In the case of the spin-based qubit, this means that the angular momentum of an electron must be transported or transferred to another electron precisely and with a minimum of disturbance—and not just once, but potentially thousands or even millions of times. A challenge for science—interconnecting the qubits is currently probably the biggest obstacle in the development of quantum computers. "It makes a difference whether you set up a single quantum bit or whether you team up tens, hundreds or thousands of them. Interactions can occur between the qubits that are difficult to control," describes Professor Guido Burkard, professor of theoretical condensed matter physics and quantum information at the University of Konstanz.

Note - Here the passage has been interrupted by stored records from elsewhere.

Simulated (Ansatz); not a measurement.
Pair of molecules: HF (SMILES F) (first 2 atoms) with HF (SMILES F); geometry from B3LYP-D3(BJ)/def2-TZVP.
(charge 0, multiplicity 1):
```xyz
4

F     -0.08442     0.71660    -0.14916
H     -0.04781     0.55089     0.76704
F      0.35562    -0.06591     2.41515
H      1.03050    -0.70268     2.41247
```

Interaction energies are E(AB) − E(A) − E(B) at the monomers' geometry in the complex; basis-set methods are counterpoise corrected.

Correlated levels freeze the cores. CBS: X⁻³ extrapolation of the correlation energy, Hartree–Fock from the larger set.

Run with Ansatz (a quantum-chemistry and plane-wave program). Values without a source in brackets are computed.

Currently, the most advanced quantum computer prototypes achieve coupling of some 20 to 50 qubits. "This is a major success already. However, there is still a long way to go before we come to an actual application. Thousands or millions of qubits are needed to perform meaningful arithmetic operations," says Guido Burkard.
The potential of silicon
The most advanced quantum computer systems to date are based on superconductors. Superconductor-based systems are extremely powerful, but they have to contend with limitations: They do not operate at room temperature, but at temperatures just above absolute zero (at around -273 C). In addition, superconductors are relatively energy-intensive and comparatively large from the point of view of technical miniaturization, so that only a small number of superconductor-based qubits fit on a chip.
Alongside the further development of superconductor qubits, research is also going into alternative systems. Silicon is one of the most promising materials: "We believe that silicon-based semiconductor qubits offer great prospects," explains Guido Burkard. Silicon-based quantum bits have the advantage that, being only a few nanometres in size, they are decidedly smaller than superconductor systems. Consequently, many more of them can be put into a computer chip—potentially millions. "Moreover, industry already has decades of experience with silicon semiconductor technology. The development and production of silicon-based qubits benefits enormously from this—which is no small advantage," Guido Burkard explains.
As early as 2017, Guido Burkard's research team, in collaboration with Princeton University and the University of Maryland, succeeded in creating a stable "quantum gate" for silicon qubits—i.e. a switching system for initially two-qubit systems that was capable of performing all the basic operations of the quantum computer. A milestone on which the physicists are now building: "Our task now is to scale up and interconnect as large a number of silicon qubits as possible with a minimum of crosstalk," Burkard says. To achieve this goal, he has now joined forces with leading research teams in the field of qubit development within the framework of three large research networks at the levels of Europe, Germany and Baden-Württemberg.